In Evan Almighty, no animals were harmed, though hundreds of animals were used in the movie, likely representing more species than any other motion picture ever made.

Species ranged from giraffes to zebus (a type of large African cattle). American Humane certified safety representative Gina Johnson says she has never worked with as many species as was seen in Evan Almighty, including badgers and hyenas, both potentially dangerous. Of course, Steve Carell, Morgan Freeman, Wanda Sykes, and the other actors weren’t on set exchanging lines with potentially dangerous animals. “If the scene required interaction with an animal – the actor was added (to the scene) later,” she says.

There was still plenty of human/wild interaction. In one scene, Carell worked with lots of birds. “Let’s just say he had a good sense of humor being under the birds,” Johnson says and laughs.

Johnson is one of ten full time American Humane certified safety representatives working on movie sets across the U.S.; another 25 representatives work part time in the U.S., as well as in other countries including the U.K., New Zealand, and Canada. A motion picture may not use the tag line ‘No Animals Were Harmed’ without an American Humane certified safety representative on-set, adhering to training and appropriate health and well-being guidelines for the animals.

On the talk show circuit promoting the movie, Sykes said, “The humane people there and the animal trainers said, ‘Now, don’t worry – this wild animal will be just fine. Just don’t look at the animal.’ I just kept looking away. I wasn’t going to have some animal say to me, ‘Are you looking at me?”

In TV interviews, Carrel said that he got into a “disagreement” with a baboon. “No question, after that day, I am sure the baboon called his agent and said, ‘I’m never working with that human again.”

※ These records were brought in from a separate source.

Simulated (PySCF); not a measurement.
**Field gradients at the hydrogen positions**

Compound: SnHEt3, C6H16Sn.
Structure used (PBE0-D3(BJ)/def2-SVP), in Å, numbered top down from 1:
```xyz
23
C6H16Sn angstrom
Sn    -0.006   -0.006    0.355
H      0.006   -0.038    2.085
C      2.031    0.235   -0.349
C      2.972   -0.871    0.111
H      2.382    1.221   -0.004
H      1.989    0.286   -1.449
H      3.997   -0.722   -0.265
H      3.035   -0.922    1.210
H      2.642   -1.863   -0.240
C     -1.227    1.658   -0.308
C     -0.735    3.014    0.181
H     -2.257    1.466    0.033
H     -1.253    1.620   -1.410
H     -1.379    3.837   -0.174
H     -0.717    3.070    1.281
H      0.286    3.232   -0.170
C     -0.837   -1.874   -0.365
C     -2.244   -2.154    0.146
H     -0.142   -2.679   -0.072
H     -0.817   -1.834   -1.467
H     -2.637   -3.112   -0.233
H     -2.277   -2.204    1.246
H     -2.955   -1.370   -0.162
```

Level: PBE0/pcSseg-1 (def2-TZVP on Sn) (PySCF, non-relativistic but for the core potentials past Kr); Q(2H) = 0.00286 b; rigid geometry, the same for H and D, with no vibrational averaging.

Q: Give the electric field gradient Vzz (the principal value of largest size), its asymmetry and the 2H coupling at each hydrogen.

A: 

Karen Rosa, director of the film & television unit at American Humane explains that concerns about animals on movies began in 1939 when a horse plummeted from a cliff into the water below during the making of Jesse James.

“This was real, no special effects,” she says. “The stunt man lost his hat and the horse lost its life. American Humane led a public outcry.” From 1940, American Humane has worked in conjunction with the Screen Actor’s Guild (SAG) to oversee protection for animals used in movies, and eventually on TV, in music videos and all SAG productions using animals. That’s about 1,000 productions a year.

However, not all movies are SAG associated; some are made outside the purview of the union, and outside the U.S., though the public doesn’t necessarily know that. One example is Brokeback Mountain, a movie shot in Canada and without American Humane being invited on-set.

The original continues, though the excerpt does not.